Composting in the Rain

Despite my occasional irritations with way the boys continue to remain so close by my side, there are upsides to their lingering dependence on me. I can still redirect muddles between them by simply leaving the room, a perfect curveball. This morning, I quelled an escalating feud between them in the living room, one I was almost ready to fuel with my own frustration, by halting mid-step, turning round and retreating to the mudroom, where I silently baffled them as I put on my socks and boots and headed out into the yard. They watched me from the stoop as I opened the shed door, near the garage, and began excavating hoes, cultivators and shovels from an ethereal matrix of dusty cobwebs, spreading them like battle artillery, single-file, to rest along a low-lying branch. And within minutes, both were eagerly digging into the understory of a giant oak tree in the front yard, heaving shovelsful of composted peat into random piles around me.

Chas soon began to look for earthworms. Crouching over the dugout, in the space I’d carved beneath the tree, he picked fat glossy creepers between his fingers and carried them around the yard, through the house for a little while, taking them on a helpless tour of distraction before returning to my side. As if he’d forgotten it was still in his hand, Chas would ask to take another bath (perhaps his third?), doe-eyed and head tilted, and I’d look down at his hand to find another gleaming, limp, pinched annelid. “I wanna put him in the bathtub,” he’d say, quite matter-of-factly. And I’d have to disagree, smiling apologetically, as I turned the compost in the drizzling rain.

Order in the Pattern of Corrugated Cardboard

We’re still unpacking. The front entry to the house offers a mudroom, which we’ve cluttered with towers of broken-down boxes, and I have to climb over these in order to get in and out of my studio, which is also half-unpacked and, incidentally, chilly. In a former life, this room was a sunroom. Now, I have a pile of baskets in one corner, plastic binfuls of fabric, open boxes of different art mediums: an encaustics box, a box of kid’s art supplies (mostly kid-claimed art media made for grownups, since I insist they use the “real” stuff under my supervision), a box of stationery supplies, textile paints, watercolors, the list goes on and I wish it would never end, but it does. I’m short on space.
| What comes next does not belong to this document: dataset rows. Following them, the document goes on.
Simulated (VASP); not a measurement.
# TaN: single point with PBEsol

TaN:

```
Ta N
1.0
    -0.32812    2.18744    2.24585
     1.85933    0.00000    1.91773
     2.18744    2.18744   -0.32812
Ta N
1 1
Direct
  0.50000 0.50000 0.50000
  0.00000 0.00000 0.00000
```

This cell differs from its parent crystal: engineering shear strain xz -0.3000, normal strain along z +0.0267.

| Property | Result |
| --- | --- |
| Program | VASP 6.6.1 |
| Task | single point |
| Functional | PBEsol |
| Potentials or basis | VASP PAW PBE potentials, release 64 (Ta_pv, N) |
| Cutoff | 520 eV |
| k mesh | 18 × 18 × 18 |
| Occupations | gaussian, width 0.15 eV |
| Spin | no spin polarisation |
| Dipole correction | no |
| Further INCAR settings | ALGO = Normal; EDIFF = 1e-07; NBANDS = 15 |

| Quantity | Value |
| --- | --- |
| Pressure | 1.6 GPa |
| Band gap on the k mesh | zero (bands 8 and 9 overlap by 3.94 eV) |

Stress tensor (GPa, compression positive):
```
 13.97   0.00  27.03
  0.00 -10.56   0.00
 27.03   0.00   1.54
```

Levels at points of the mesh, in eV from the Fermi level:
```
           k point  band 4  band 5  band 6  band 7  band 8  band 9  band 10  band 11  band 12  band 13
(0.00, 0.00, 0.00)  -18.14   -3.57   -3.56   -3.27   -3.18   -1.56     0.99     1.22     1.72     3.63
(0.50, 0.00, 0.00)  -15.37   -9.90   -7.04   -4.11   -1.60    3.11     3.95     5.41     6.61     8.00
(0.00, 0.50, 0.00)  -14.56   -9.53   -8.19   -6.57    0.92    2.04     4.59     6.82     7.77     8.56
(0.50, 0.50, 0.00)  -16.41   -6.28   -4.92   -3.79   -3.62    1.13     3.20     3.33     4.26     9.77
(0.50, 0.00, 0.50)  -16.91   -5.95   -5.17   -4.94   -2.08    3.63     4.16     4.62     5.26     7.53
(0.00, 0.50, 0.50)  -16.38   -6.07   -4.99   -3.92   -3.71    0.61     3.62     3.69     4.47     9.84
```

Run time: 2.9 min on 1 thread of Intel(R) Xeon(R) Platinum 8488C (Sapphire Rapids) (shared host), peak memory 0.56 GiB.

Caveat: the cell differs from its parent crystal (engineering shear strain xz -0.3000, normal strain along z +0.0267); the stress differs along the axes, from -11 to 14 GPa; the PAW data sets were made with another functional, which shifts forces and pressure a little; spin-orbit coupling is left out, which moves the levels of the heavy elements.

I’m finding a rhythm again with the kids, home-based, and feeling more stable. Last week I made a daily schedule, surprisingly fascist in its organization, and I started using it throughout the day as lifeline in this sea of chaos I sail with these two wildchildren. I noticed myself returning to the paper mostly during the early afternoon hours, reminding myself that it was quiet time, and following up with whatever needed to be done at the moment so that I’d stay on course. I found it oddly relaxing, comforting, knowing that this happens at such-and-such time and that happens at 2:30, so there was no guesswork or thinking on the fly about what to do next. For so long I’d been in transition-mode, hungry flotsam ready for anchor. It’s not enough to have the house, have the stuff, have the cars, and have the heat on. In my case, as with probably anyone, it’s not really home until you start to sink into the saddle and ride from the seat. Not quite autopilot, but operating more fluidly. Gracefully?

And I’m starting to feel like I’m home, as memory picks up and I am recognizing the seasonal shifts and nuances of the different habitat here. It has started raining periodically, like it’s supposed to. And the rain–it’s finally sinking into my head now–is not the torrential, melodramatic rain one is accustomed to in Texas, but instead a wispy, snivelling drawn-out weep, not unlike the vegetable misters in the grocery stores–that crisps the new fern fronds, standing attention over last summer’s spoils, and coaxes Spring out of the tips of each branch and stem and sleeping bulb. It smells like a florist’s shop, evergreen and eucalyptus, lily-of-the-valley, quince blossom perfection. We ate grapefruits off the tree in the yard, yesterday (delicious! like a sweet tart).

I’ve taken to a particular walking place that overlooks the bustling Silicon Valley. Today, a muddy trail where I did more skating than walking (and certainly not running). Rain has puddled in day-old hoofprints of horse and deer, a few lone large cat paws. Birds, everywhere; around a bend the quail
bolt in muffled exodus through the heather. It’s good to be connecting several times each week with the real natives of this paradise, hidden to the side of the sprawling concrete abandon of startups and box stores. We’re lucky enough to live close enough to it’s edge, in the agricultural transition zone, ripe with fruit trees and vineyards and borderline healthy air to breathe.

((sigh)) Back to unpacking…

Our Third Child

bathtub.JPG

I read somewhere, ten years ago when we were puppy-surfing, that a Jack Russell Terrier is like having a perpetual three year-old in the house. Well, that’s pretty true. Seti, our dog, is all about the “now” and the “me” and balls and toys. He doesn’t always share; in fact, he’s always hoarded his own ball at the dog park, fending off dumbfounded pit bulls and retrievers five times his size, just by the obnoxious tang in his snarl. And, just like any preschooler, you can distract him off the nasty scent of a dead rat in the backyard just by saying the magic words “where’s your ball?” It’s so easy.

Ball. Ball is life. Well, ball is second to frisbee, but we’re out of frisbees right now. We have two chronically wet tennis balls (you can see why, above) and one racquetball (a far superior choice to all manufactured dog toys for the medium dog set). Seti will carry the ball around the house, right under your feet, hoping you will throw it. When you sit down to talk on the phone, he will drop it at your feet. When you try disapppearning into the bathroom for ten minutes, he’ll unlock the door with his razor sharp Jack Russell perserverence and drop the ball at your feet. And certainly, when you slip into a nice warm bath, ready to erase the day’s grime off your body and soul, Seti will come and drop the dirty ball into the bathwater. Then he’ll sit and stare at you imploringly, his brown eyes now big obsidian orbs, penetrating their voodoo into your weariness, and there’s no way to resist him: you find yourself throwing the ball this way and that, trying to outwit the bastard but damned if he doesn’t catch your every curveball! He’s a machine. He’ll do this all day. And here he is, twisting Chas’ arm in the new bath.